Huh, okay. A ten-cent bag of chips. I can do this.
All we have to do is come up with an approximate date for the recipe, then figure out what a ten-cent bag of chips looked like at the time.
Campbell’s mushroom soup came out around 1934, and the recipe looks like it was written with a fountain pen (which by itself doesn’t mean anything, but can suggest that between newer and older recipes, start with older).
But are the eggs supposed to be hard-boiled? From the October 7, 1954 edition of the Jefferson City (Missouri) Post-Tribune:
Tuna Fish Casserole
1 can Tuna Fish-flaked
Mix all ingredients together. Bake in casserole in a moderate oven (350 degree) 40 to 50 minutes.
But then, what about this recipe from a couple decades later, printed in the May 10, 1971 edition of the Petersburg (Virginia) Progress?
Mrs. Henry W. O’Mery
Rt. 1, Box 28 A
Tuna Fish Casserole
1 can tuna fish
In a baking dish, place a layer of tuna fish then a layer of potato chips crush, a layer of egg. Repeat the layers until all have been used. Pour cream of mushroom soup which has been thinned with water over mixture. Bake at 350 degrees until heated through. 4 servings.
So, okay. A 25-cent bag of potato chips in 1954 if you use three eggs, and a 20-cent bag in 1971 if you use one egg. And I’m looking for an undetermined date when you’d use two eggs and a 10-cent bag of chips. Let me say the following to the housewives of the 20th century who wrote these recipes:
The wrinkle here is that newspaper ads don’t include potato chip prices in the 1950s, for the most part, for precisely the same reason the authors of these recipes didn’t include a size: the price was printed on the bag. And fortunately, for a recipe like this, we don’t really have to be exactly right. It’s not like the quantity of potato chips will make a casserole fail.
But my best guess, based on looking at the prices on wrappers from various years, is that this is recipe calls for somewhere around 1-1/2 ounces of potato chips. Why? Well, looking at the prices on wrappers, that makes the most sense for what you’d get for 10 cents somewhere in the 1940s or 1950s.

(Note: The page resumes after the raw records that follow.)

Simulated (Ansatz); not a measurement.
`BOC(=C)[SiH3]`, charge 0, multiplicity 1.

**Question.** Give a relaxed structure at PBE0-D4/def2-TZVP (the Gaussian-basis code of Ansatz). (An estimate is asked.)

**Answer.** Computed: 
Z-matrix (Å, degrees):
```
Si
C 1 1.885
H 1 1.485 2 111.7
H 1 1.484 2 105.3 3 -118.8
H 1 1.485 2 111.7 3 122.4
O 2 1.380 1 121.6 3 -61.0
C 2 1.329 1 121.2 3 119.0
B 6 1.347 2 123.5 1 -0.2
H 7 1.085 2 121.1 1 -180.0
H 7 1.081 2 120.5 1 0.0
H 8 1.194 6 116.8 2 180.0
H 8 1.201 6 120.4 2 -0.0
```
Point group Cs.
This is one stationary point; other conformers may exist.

|1930s||5 c.||3/4 oz.||Utz|
|1940s||15 c.||2-1/2 oz.||Crispy’s|
|1940s||15 c.||2-3/4 oz.||Laura Scudder|
|1940s||10 c.||1-1/2 oz.||Wise|
|1950s||10 c.||1 oz.||Blue Bell|
|1950s||29 c.||4-1/4 oz.||Helms|
|1970s||35 c.||3 oz.||Laura Scudder|
From the box of H.P., sold in Paradise, Arizona.
1 can tuna
2 eggs (whole)
10-cent package potato chips (broken up) [Note: Probably around 1-1/2 oz.]
1 can mushroom soup (Campbell’s)
Milk equal to the soup (use soup can to measure)
1 slice bread, broken up
Mix tuna, mushroom soup, milk, eggs, and potato chips together, leaving some of the chips for top. Bake at 400 deg. for 30 minutes. Do not salt as the chips are salty enough for the seasoning.